Then, this week’s finale boldly brought Danny back into the picture after making us hate him all season. He and Mindy give in to their undeniable chemistry and hook up in a stalled elevator, even though he’s engaged — unbeknownst to Mindy — and she’s in a new will-they-won’t-they with her office mate Dr. Jody Kimball-Kinney. Danny and Mindy even exchange declarations of love … before Mindy gets home to find that Jody has made the grand gesture of buying the apartment above her to make room for Leo. It was riveting because we’ve invested so much in Danny and Mindy — and because Kaling and Messina are hot like fire together.
But in the harsh light of the morning after, there’s the fact that Messina is moving to guest-star status next season, hardly a great sign for the relationship. What might that mean for the show going forward?
On the one hand, we’re back in rom-com heaven, the show’s prime territory. Its most memorable episodes have used big gestures to great effect, like when Danny and Mindy kissed on the plane, when Danny danced for her to Aaliyah’s “Try Again,” when Danny flew to India to ask Mindy’s parents for her hand in marriage. This week’s rekindling and new love-triangulating felt all the more epic because we’ve missed those moments so much, and because just a few episodes ago, the show was treading water with throwaway dates we’d never see again, trips to Princeton and Texas, and a company softball game.
Furthermore, Mindy has even started to sell me on her opposites-attract relationship with Jody, a backwards Southern jerk somehow made kind of charming by Garret Dillahunt. Having Danny around gives them a hurdle to jump as a couple — a key ingredient to a lasting sitcom romance.

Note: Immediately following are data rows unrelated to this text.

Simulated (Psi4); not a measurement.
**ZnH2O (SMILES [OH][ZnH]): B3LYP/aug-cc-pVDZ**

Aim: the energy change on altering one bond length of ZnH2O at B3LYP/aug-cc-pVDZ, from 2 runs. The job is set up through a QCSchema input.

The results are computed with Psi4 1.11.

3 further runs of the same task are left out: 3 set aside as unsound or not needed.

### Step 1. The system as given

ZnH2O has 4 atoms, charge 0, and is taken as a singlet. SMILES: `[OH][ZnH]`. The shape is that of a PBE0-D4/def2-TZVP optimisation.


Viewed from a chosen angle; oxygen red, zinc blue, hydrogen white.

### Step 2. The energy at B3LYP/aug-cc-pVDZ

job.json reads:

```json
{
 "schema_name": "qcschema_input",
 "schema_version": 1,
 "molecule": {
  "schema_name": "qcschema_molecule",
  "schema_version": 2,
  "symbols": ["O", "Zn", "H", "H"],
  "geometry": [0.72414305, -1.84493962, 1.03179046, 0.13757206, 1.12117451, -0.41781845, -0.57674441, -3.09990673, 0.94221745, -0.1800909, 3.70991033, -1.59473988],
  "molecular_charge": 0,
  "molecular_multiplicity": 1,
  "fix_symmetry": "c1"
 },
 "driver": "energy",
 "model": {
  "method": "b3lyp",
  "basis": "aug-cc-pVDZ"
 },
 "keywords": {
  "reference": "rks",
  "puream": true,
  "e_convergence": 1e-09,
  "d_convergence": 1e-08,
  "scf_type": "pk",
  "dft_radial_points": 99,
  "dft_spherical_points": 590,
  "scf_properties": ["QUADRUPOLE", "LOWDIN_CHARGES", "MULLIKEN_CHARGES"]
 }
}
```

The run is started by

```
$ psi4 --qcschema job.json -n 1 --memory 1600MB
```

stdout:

On the other hand, Mindy and Jody have plenty of built-in hurdles. He’s a sexist philanderer, a good-old-days boy, the absolute opposite of Mindy. (Well, they clearly both like sex. But other than that.) Wrenching us back into the heartache of Mindy’s relationship with Danny is recklessly risky: Like Mindy, we’re likely to experience that heartache all over.
It’s hard to know whether to trust Danny — or The Mindy Project — with our hearts again. And its finale cliffhanger makes you wonder whether the show has a clear direction, an endgame, a message. I’m all for learning from mistakes in love. But what is it that Mindy is trying to teach us?